Monday, December 16, 2013

How to increase Xmx for the hadoop client applications

Sometimes you need more memory for hadoop client application tools like hive, beeline or pig.
export HADOOP_CLIENT_OPTS=-Xmx2G

Thursday, December 12, 2013

Find out the total size of directories with the 'du' command

To get a sorted list of folder sizes run:
du -sm * | sort -n

How to access the web interface of a remote hadoop cluster over a SOCKS proxy

You want to use the web interface of a hadoop cluster but you only have ssh access to it? SOCKS is the solution:

Use ssh to open a SOCKS proxy:

ssh -f -N -D 7070 user@remote-host
Click here for an explanation of the command.

After that you can configure firefox to use this proxy:

  1. Go to the manual proxy settings and add localhost:7070 as SOCKS v5 host
  2. Go to about:config and set network.proxy.socks_remote_dns to true to use DNS resolution over the proxy (thanks to Aczire for this!).
Thats all!

Wednesday, December 11, 2013

How to rsync a folder over ssh

Another short shell snippet:

rsync -avze ssh source user@host:target-folder
For an explanation of the command click here.

Monday, October 28, 2013

How to write unit tests for your Hadoop MapRecude jobs

Simple answer: use MRUnit.

You will need a classifier to include it in your maven project:

  <dependency>
   <groupId>org.apache.mrunit</groupId>
   <artifactId>mrunit</artifactId>
   <version>1.0.0</version>
   <classifier>hadoop2</classifier>
   <scope>test</scope>
  </dependency>

Time based tests with joda time

In unit tests it is helpful to set a fixed date and time. With joda time you can do this by simply calling
DateTimeUtils.setCurrentMillisFixed(new DateTime(2013, 3, 2, 0, 0).getMillis());

Tuesday, October 8, 2013

How to launch eclipse with a specific jdk on mac os

Edit /Eclipse.app/Contents/MacOS/eclipse.ini. Add the following before -vmargs:
-vm 
/path/to/java/home
The linebreak after -vm matters! To find out the path to java home run
/usr/libexec/java_home
or 
/usr/libexec/java_home -v 1.7

Tuesday, October 1, 2013

How to install the sun 6 / oracle 7 jdk on ubuntu

https://github.com/flexiondotorg/oab-java6 provides a script for building a java package for sun jdk 6 and oracle jdk 7 for ubuntu.
wget https://github.com/flexiondotorg/oab-java6/raw/0.3.0/oab-java.sh -O oab-java.sh
chmod +x oab-java.sh
sudo ./oab-java.sh

sudo apt-get install sun-java6-jdk

Friday, September 27, 2013

How to cache your git credentials

The following command tells git to cache your password for 5 minutes:
git config --global credential.helper 'cache --timeout=300'
See also http://git-scm.com/docs/git-credential-cache.

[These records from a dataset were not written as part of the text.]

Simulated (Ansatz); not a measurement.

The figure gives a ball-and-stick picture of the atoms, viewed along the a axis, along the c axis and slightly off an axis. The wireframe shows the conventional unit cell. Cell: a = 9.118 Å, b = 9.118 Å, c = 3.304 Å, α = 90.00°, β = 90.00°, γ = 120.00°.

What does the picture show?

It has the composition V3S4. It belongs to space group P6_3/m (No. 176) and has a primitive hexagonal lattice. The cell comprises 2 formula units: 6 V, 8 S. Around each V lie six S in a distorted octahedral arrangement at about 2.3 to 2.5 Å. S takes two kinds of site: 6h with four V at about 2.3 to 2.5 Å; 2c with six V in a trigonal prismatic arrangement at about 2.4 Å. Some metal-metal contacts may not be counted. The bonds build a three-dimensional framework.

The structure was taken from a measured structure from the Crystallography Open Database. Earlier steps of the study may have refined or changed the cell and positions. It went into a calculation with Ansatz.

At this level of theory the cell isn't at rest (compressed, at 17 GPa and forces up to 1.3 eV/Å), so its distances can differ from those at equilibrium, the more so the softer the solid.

https://confluence.atlassian.com/display/STASH/Permanently+authenticating+with+Git+repositories

OS X

Follow these steps to use Git with credential caching on OS X:
  1. Download the binary git-credential-osxkeychain.
  2. Run the command below to ensure the binary is executable:
    chmod a+x git-credential-osxkeychain
  3. Put it in the directory /usr/local/bin.
  4. Run the command below:
    git config --global credential.helper osxkeychain

Monday, September 2, 2013

Use avro-tools to inspect avro files in hdfs

Since version 1.7.5 avro-tools include support for hdfs tools. To read an avro file in hdfs use the following:
hadoop jar avro-tools-1.7.5.jar  tojson hdfs://<hostname>:/path/to/file.avro | less

Tuesday, August 20, 2013

Working with data

A very important insight from http://radar.oreilly.com/2012/07/data-jujitsu.html I want to share with you:

 It’s impossible to overstress this: 80% of the work in any data project is in cleaning the data.

Monday, August 19, 2013

Sunday, August 18, 2013

How to serve files over http from the shell

This blog published a short bash script for serving files over http. Because I like this solution so much I copy it for you here:
while true; do { echo -e 'HTTP/1.1 200 OK\r\n'; cat <filename>; } | nc -l 8080; done

Tuesday, August 6, 2013

How to enable snappy compression using cascading

The following code enables snappy compression for the output of a cascading flow:
Properties properties = new Properties();
// set path to main class
AppProps.setApplicationJarClass(properties, Main.class);

// compress mapreduce output
properties.put("mapred.output.compress", "true");

// set compression codec
properties.put("mapred.output.compression.codec", "org.apache.hadoop.io.compress.SnappyCodec");

FlowConnector flowConnector =  new HadoopFlowConnector(properties);

Thursday, June 27, 2013

How to create an executable jar file with maven

Executable jars may be created using the maven shade plugin. The shade plugin allows for the creation of 'uber-jars'. This are self contained jar files which contain the application code as well as all dependencies.
The shade plugin is configured in the build-section of your pom.xml:
  <build>
    <plugins>
      <plugin>
        <groupId>org.apache.maven.plugins</groupId>
        <artifactId>maven-shade-plugin</artifactId>
        <version>2.1</version>
        <configuration>
          <!-- put your configurations here -->
        </configuration>
        <executions>
          <execution>
            <phase>package</phase>
            <goals>
              <goal>shade</goal>
            </goals>
          </execution>
        </executions>
      </plugin>
    </plugins>
  </build>

To make the jar file executable, is has to contain an MANIFEST.MF which names the class containing the main function. Just add the following lines to the plugin config:

<configuration>
  <transformers>
    <transformer implementation="org.apache.maven.plugins.shade.resource.ManifestResourceTransformer">
      <mainClass>path.to.MainClass</mainClass>
    </transformer>
  </transformers>
</configuration>

See also: http://maven.apache.org/plugins/maven-shade-plugin/examples/executable-jar.html

Big Data Priciples - Part I

Your Input Data Is Immutable

Data storage systems are used to store information. This information may change in the course of time. You have two basic options to reflect these changes in your data storage systems:
  • Update the information
  • Store the new information in addition to the existing information
Consider the following example:

In a social network a user has a list of followers. This list may be modified by two events:

  • follow event - A new follower is added to the list of followers
  • unfollow event - A follower chooses to unfollow the user.
One possibility to store this information is to always store and update a list of current followers for each user. Each time a new follower is added or removed you update this list in your storage system.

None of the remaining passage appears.